From 3eb9a4130a365ed0ce8ee3df7ebdd35c658ff27a Mon Sep 17 00:00:00 2001
From: youainti <youainti@protonmail.com>
Date: Fri, 30 Dec 2022 00:26:36 -0800
Subject: [PATCH] Got parsing updated to new format

---
 Parser/extraction_lib.py | 72 +++++++++++++++++++++++-----------------
 1 file changed, 41 insertions(+), 31 deletions(-)

diff --git a/Parser/extraction_lib.py b/Parser/extraction_lib.py
index 1d3b26b..8a3628f 100644
--- a/Parser/extraction_lib.py
+++ b/Parser/extraction_lib.py
@@ -123,14 +123,17 @@ def extract_study_statuses(study_status_form, version_a,version_b):
     StudyStatusData objects, 
 
     """
+
     #get rows
     rows = study_status_form.table.tbody.find_all("tr")
     #iterate through rows, 
     for trow in rows:
         #matching on rowLabels
+
         match tr_to_td(trow):
-            case ["Primary Completion:" as row_label, tag]: 
-                old,new = split_by_version(tag)
+            case ["Primary Completion:" as row_label, old,new]: 
+                print("row matched: {}".format(row_label)) if VERBOSE else ""
+
                 tagdate1 = extract_date_and_tag(old.text)
                 version_a._primary_completion_date = tagdate1.date
                 version_a._primary_completion_date_category = optional_strip(tagdate1.tag)
@@ -139,8 +142,8 @@ def extract_study_statuses(study_status_form, version_a,version_b):
                 version_b._primary_completion_date = tagdate2.date
                 version_b._primary_completion_date_category = optional_strip(tagdate2.tag)
 
-            case ["Study Start:" as row_label, tag]: 
-                old,new = split_by_version(tag)

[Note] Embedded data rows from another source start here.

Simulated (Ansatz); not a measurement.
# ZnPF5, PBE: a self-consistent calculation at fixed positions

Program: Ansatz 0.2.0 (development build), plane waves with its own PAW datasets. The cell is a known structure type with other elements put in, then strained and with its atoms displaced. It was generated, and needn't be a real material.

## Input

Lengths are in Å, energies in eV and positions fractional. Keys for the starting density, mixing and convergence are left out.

+            case ["Study Start:" as row_label, old, new]: 
+                print("row matched: {}".format(row_label)) if VERBOSE else ""
                 tagdate1 = extract_date_and_tag(old.text)
                 version_a._start_date = tagdate1.date
                 version_a._start_date_category = optional_strip(tagdate1.tag)
@@ -149,21 +152,23 @@ def extract_study_statuses(study_status_form, version_a,version_b):
                 version_b._start_date = tagdate2.date
                 version_b._start_date_category = optional_strip(tagdate2.tag)
 
-            case ["Study Completion:" as row_label, tag]:
-                old,new = split_by_version(tag)
+            case ["Study Completion:" as row_label, old,new]:
+                print("row matched: {}".format(row_label)) if VERBOSE else ""
                 tagdate1 = extract_date_and_tag(old.text)
                 version_a._completion_date = tagdate1.date
                 version_a._completion_date_category = optional_strip(tagdate1.tag)              
-
                 tagdate2 = extract_date_and_tag(new.text)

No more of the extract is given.